At least 70 dead in Texas flash floods
At least 70 deaths—including the deaths of 21 children—have now been confirmed in the central Texas flash floods, according to the latest update from officials, though several children from a summer camp remain unaccounted for as blame swirls over preparedness and whether residents were properly alerted.
Rescue teams are searching for a group of 11 campers who were attending Camp Mystic, an all-girls Christian summer camp on the banks of the Guadalupe River, as well as one counselor, Leitha said.
More than 850 people have been rescued across Kerr County, which saw some of the worst flooding, Texas Gov. Greg Abbott said.
“We’re seeing bodies recovered all over, up and down,” Kerrville City Manager Rice Dalton said Sunday, as search-and-rescue operations focused on finding the remaining missing campers.
President Donald Trump signed a major disaster declaration for Kerr County on Sunday morning, while Abbott declared Sunday a “day of prayer.”
W. Nim Kidd, director of the Texas Division of Emergency Management, faulted the National Weather Service for not predicting “the amount of rain we saw,” though alerts were issued beforehand and as it became clear the region was facing a flash flood emergency.

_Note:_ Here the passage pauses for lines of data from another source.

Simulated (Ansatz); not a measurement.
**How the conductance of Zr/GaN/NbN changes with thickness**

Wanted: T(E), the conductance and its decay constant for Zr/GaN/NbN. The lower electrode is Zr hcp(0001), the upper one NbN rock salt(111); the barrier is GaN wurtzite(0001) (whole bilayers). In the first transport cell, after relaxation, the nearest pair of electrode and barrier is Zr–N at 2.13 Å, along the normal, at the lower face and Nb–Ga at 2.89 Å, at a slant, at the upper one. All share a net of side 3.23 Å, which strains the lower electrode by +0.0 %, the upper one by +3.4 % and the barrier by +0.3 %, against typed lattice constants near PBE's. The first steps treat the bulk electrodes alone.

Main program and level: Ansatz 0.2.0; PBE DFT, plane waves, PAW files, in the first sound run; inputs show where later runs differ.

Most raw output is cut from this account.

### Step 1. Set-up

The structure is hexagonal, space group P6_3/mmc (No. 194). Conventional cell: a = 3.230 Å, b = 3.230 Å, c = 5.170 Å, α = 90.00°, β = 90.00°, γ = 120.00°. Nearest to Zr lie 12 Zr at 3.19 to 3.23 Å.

The NWS issued a flash flood watch Thursday afternoon that noted Kerr County, where much of the flooding began early Friday morning, was a particularly vulnerable area, along with more urgent flash flood emergency alerts in the overnight hours as the disaster unfolded.
The NWS was one of several federal agencies targeted by the controversial cost-cutting efforts of the Trump administration’s Department of Government Efficiency, and has recently laid off nearly 600 employees—around the same amount of staffers it lost in the 15 previous years, the Texas Tribune reported.
Homeland Security Secretary Kristi Noem said the Trump administration would “honor” a federal disaster declaration from Abbott, who also declared Sunday a “day of prayer” as first responders search for the missing campers.
Authorities in Kerr County confirmed at least 59 people, including 21 children, were killed in the floods, Kerr County Sheriff Larry Leitha said at a press conference Sunday, with the death toll expected to rise. One woman was found dead in a submerged car in Tom Green County, the San Angelo Police Department confirmed on social media Saturday, while another person was found dead trapped underneath a vehicle in Williamson County, officials there confirmed Sunday. At least three more people were found dead in Burnet County, the Burnet County Sheriff’s Office reported after search-and-rescue operations rescued over 50 residents, and at least four more bodies were recovered in Travis County, according to multiple reports, while officials in Kendall County confirmed in a Sunday morning update two residents died.
Although the NWS issued warnings about the incoming weather system and the potential for massive flooding as early as Friday morning, it remains unclear why Camp Mystic and other summer camps in the area were not evacuated sooner. “That is a great question,” Kerrville City Manager Rice Dalton said when pressed about this Sunday, but did not provide an answer. Instead, Dalton said the city was still focused on searching for the remaining missing children.
Kerr County Judge Rob Kelly, when he was asked why camps along the Guadalupe were not evacuated, told reporters Friday, “I can’t answer that, I don’t know,” before saying the county had “no reason to believe that this was going to be anything like what’s happened here.”
There is still a risk for more rain in central Texas. The NWS issued another flood watch for north-central Texas through Sunday evening, as well as a flash flood warning for parts of Bosque, Hill, Johnson and Somervell Counties as heavy rains inundate the region.